Senior DevOps question. Candidates who build and push without testing or scanning are shipping unvalidated images. Those who understand layer caching in CI, immutable tags, and image promotion have production-grade pipelines.
Show the key difference: "Memory limits are hard — exceed them and the OOM killer terminates your process. CPU limits are soft — exceed them and your container gets throttled. I profile the application first, then set limits with headroom."

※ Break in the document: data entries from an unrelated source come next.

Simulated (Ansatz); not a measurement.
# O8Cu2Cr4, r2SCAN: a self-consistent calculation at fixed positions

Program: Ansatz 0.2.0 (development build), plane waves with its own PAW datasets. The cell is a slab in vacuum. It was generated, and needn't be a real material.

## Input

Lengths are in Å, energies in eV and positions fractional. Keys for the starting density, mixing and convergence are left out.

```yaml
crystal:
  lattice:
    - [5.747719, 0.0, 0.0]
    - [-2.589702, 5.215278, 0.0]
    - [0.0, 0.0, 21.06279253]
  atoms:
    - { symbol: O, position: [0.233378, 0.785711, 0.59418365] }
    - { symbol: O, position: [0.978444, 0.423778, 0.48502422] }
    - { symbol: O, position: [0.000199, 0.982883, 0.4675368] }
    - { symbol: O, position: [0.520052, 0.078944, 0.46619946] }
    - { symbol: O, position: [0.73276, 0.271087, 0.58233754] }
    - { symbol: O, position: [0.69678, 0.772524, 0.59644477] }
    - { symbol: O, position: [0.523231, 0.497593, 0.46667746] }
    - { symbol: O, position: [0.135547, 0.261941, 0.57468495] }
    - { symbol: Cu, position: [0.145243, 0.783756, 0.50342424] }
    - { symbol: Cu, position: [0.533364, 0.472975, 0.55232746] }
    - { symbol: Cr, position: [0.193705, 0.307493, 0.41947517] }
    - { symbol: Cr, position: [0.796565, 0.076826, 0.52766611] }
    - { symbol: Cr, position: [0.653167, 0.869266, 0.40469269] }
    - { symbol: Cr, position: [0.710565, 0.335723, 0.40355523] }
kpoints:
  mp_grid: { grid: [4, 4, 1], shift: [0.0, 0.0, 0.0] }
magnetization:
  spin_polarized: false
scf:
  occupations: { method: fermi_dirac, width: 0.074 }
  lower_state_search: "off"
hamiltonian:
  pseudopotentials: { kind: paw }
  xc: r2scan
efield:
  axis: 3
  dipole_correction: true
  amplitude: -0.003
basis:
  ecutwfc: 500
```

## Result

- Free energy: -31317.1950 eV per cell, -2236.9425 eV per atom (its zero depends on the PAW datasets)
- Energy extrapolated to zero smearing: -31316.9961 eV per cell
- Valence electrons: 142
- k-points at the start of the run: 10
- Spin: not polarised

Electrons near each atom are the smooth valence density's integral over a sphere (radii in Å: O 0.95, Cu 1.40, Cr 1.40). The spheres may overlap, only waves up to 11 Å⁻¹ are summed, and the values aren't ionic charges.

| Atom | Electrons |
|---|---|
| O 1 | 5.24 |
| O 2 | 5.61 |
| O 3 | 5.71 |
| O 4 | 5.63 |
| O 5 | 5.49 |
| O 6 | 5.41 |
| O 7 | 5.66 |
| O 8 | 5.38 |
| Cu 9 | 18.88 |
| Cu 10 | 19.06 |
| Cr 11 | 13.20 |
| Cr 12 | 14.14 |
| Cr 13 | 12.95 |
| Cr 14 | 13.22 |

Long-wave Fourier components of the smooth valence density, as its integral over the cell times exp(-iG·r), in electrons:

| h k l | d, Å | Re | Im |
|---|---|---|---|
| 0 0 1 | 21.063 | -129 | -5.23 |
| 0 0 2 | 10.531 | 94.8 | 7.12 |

Memory: set with --memory flag or deploy.resources.limits.memory in Compose. When a container exceeds its memory limit, the kernel OOM-kills the process (exit code 137). Memory reservation (--memory-reservation) is a soft limit for scheduling. CPU: --cpus limits the number of CPU cores, --cpu-shares sets relative weight for scheduling. Unlike memory, exceeding CPU limits does not kill the container — it gets throttled. Strong candidates discuss: the difference between limits (hard ceiling) and reservations (scheduling hint), swap limits (--memory-swap), the impact of CPU throttling on application latency, monitoring container resource usage with docker stats, and setting appropriate limits based on application profiling rather than guessing.
Tests operational understanding. Candidates who do not set resource limits risk one container consuming all host resources. Those who understand the difference between memory kills and CPU throttling can troubleshoot production performance issues.
Show a practical strategy: "Every image gets a git SHA tag for traceability and a semver tag for releases. CI scans before push. A cron job deletes images older than 90 days except tagged releases. Production always pulls a specific SHA, never latest."
Tagging strategies: semantic version tags (v1.2.3) for releases, git SHA tags for traceability, environment tags (staging, production) as mutable pointers, and never use latest in production (it is ambiguous and mutable). Image cleanup: set retention policies to delete old images (by age or count), use registry garbage collection, and remove untagged manifests. Security scanning: integrate Trivy, Snyk, or Docker Scout into CI to scan before pushing, and periodically scan existing images for newly discovered CVEs. Strong candidates discuss: multi-architecture manifests, registry mirroring for availability, pull-through caches for rate limit avoidance, and image signing with cosign or Docker Content Trust for supply chain security.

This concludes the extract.